To prove the value of his approach, Seales asked the Bodleian to let him analyze P.Herc. 118. If all went well, he hoped, he might get a shot at scanning the intact scrolls later. “We wouldn’t necessarily have chosen to get involved, except for Brent’s enthusiasm,” says Howell. So in July 2017, the 12 frames were removed from storage and taken to Howell’s third-floor office—something of a coup for Seales, given their invaluable nature. Cheerful and ruddy-faced, Howell has worked in conservation for close to 35 years, and even he felt daunted as the protective glass frames were removed, exposing the fragile papyrus beneath. “These are the most terrifying objects I’ve ever handled,” he says. “If you sneeze, they’d blow away.”

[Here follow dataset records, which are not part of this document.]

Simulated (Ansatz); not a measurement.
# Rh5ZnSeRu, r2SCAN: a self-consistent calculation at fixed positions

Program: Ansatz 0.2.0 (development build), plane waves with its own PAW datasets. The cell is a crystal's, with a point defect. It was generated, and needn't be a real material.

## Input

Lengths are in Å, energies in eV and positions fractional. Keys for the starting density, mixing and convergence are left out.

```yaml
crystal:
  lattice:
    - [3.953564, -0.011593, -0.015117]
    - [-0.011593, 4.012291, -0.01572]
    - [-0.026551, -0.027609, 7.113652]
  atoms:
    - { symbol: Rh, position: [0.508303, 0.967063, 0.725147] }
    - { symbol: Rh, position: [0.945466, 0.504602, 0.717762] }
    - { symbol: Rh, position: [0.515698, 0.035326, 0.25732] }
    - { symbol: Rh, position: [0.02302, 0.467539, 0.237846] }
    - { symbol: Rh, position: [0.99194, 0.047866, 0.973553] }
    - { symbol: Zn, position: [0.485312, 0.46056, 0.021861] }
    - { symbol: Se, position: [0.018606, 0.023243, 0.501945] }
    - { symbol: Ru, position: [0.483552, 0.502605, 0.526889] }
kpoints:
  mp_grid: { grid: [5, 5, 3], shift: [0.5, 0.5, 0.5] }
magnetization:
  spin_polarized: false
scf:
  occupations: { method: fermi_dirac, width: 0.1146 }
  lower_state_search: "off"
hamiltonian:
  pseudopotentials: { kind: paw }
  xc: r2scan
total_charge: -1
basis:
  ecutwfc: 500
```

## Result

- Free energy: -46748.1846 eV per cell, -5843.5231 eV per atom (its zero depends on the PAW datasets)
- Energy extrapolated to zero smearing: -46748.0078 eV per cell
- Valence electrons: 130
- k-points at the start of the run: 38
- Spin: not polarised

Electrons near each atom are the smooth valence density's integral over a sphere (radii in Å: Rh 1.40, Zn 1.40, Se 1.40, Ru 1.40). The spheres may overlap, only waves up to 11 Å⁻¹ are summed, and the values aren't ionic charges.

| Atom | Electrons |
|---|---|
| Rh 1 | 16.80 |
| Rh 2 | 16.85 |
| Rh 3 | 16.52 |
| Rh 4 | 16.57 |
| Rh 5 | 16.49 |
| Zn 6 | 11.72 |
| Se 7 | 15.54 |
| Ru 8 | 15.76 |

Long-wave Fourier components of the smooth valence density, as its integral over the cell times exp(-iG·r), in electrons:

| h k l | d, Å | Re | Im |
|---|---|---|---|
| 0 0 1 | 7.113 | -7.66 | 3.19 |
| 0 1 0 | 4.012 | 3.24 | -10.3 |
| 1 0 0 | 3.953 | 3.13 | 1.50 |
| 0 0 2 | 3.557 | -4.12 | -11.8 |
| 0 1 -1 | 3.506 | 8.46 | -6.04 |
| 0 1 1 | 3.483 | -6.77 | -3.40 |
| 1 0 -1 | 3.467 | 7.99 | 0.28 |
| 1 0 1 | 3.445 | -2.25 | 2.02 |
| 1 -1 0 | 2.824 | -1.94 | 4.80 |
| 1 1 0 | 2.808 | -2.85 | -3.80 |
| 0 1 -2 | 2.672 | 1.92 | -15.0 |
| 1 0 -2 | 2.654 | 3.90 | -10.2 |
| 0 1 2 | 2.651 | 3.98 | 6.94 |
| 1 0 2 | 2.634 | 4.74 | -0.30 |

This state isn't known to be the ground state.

Seales and another colleague scanned these scroll fragments using a hand-held 3-D scanner called an Artec Space Spider. Meanwhile, Howell carried out hyperspectral imaging, which uses hundreds of wavelengths of light. Howell listened to Pink Floyd through noise-canceling headphones to escape the grinding noise of the scanner, he says, plus the knowledge that if anything went wrong, “I might as well pack my bags and go home and not come back.”
After Seales returned to Kentucky, he and his colleagues spent months mapping all of the available 2-D images onto the 3-D template produced by the Artec Space Spider. This past March, they returned to Oxford to present the results on a big screen to a packed conference room. At such a high resolution, the charred papyrus resembled a dark-brown mountain range as seen from above, with lines of text snaking over the ridges and peaks. There was a gasp from the audience as Seales’ student Hannah Hatch rotated the image, then zoomed into creases and peeked over folds, flipping seamlessly between high-resolution photographs, infrared images and even the disegni drawings—all matched up to the 3-D template.
Shortly afterward, James Brusuelas, an Oxford papyrologist working with Seales, revealed several new details visible in the scans, such as the name Pythocles, who was a young follower of Epicurus. More important, Brusuelas was able to decipher the column structure of the text—17 characters per line—which will be crucial for reading the rest of the roll, particularly when trying to join different fragments together. “We have the basic information we need to put Humpty Dumpty back together again,” he said.
The audience buzzed with questions and applause. It was the reaction Seales was hoping for, and a step toward his real goal—gaining access to intact scrolls.
He’d saved his own presentation until last. It wasn’t about P.Herc. 118, but rather one tiny letter: the lunate sigma.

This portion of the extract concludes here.